Former US senator and Rhode Island governor Lincoln Chafee will seek the nomination of the Democratic party to run for US president in 2016.
“We must deliberately and carefully extricate ourselves from expensive wars,” Mr Chafee said on Wednesday.
Mr Chafee has served as a Republican and an Independent but has never before run for office as a Democrat.
Analysts say he will aggressively attack presumptive front-runner Hillary Clinton on her foreign policy record.
In his announcement speech, he called for the US to move to the metric system and end capital punishment. He also advocated an “open-minded approach” to drug trafficking.
But his priority would be to end all US wars.
“Let’s wage peace in this new American century,” he said.
Mr Chafee joins Mrs Clinton, Vermont Senator Bernie Sanders and former Maryland Governor Martin O’Malley in the Democratic primary race.
Analysis: Anthony Zurcher, Washington
There are candidates who have a challenging road to their party’s presidential nomination. There are candidates who have near insurmountable objects blocking their path to the prize – usually money and campaign organisation.
And then there’s Lincoln Chafee.
The Rhode Island Republican-turned-independent-turned-Democrat raised eyebrows in April when he hinted, with little apparent warning or visible preparation, that he was considering a Quixotic bid for the Democratic nomination.
But here he is, announcing that he will be the third candidate to challenge prohibitive favourite Hillary Clinton for the party’s presidential nod.
It’s difficult to imagine a winning path for the second-generation US senator, whose biggest headline on the day he entered the race was that he had lost the login information for the Facebook page he maintained while running for governor.
Politico’s Ben White gave it a try, however, tweeting his suggested campaign slogan: “Chafee 2016: Because all the other candidates might die.”
Mr Chafee has so far been the Democrat most willing to directly criticise Ms Clinton, particularly over her Senate vote in favour of the Iraq War.
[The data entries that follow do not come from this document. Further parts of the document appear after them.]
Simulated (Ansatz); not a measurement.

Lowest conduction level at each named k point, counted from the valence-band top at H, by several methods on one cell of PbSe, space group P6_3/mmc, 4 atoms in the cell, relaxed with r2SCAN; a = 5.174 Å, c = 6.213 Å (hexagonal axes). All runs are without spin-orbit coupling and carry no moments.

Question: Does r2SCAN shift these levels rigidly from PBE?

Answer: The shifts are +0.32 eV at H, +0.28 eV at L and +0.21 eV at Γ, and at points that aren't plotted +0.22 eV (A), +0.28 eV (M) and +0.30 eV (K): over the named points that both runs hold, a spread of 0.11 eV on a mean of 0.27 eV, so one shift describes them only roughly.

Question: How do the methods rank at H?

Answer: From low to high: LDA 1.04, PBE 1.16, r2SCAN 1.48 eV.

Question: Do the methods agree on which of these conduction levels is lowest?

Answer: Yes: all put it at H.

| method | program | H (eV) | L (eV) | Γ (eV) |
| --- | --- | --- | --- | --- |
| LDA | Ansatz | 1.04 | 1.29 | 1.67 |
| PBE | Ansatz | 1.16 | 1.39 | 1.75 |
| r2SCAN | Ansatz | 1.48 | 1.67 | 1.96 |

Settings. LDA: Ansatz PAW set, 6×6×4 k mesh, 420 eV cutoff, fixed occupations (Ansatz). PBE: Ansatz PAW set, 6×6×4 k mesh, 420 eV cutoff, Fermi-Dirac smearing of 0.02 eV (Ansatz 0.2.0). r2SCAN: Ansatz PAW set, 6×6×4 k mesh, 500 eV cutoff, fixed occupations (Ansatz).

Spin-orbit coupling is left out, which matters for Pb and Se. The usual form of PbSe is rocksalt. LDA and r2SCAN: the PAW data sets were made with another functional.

“I don’t think anybody should be president of the United States that made that mistake,” Mr Chafee told the Washington Post in April.
Mr Chafee’s rivals have already built robust campaign operations with staff across the country, a step he has yet to take.
Before splitting with the Republicans he had consistently been called the party’s most liberal lawmaker.
In 2002 he was the only Republican member of the Senate to vote against authorising the invasion of Iraq.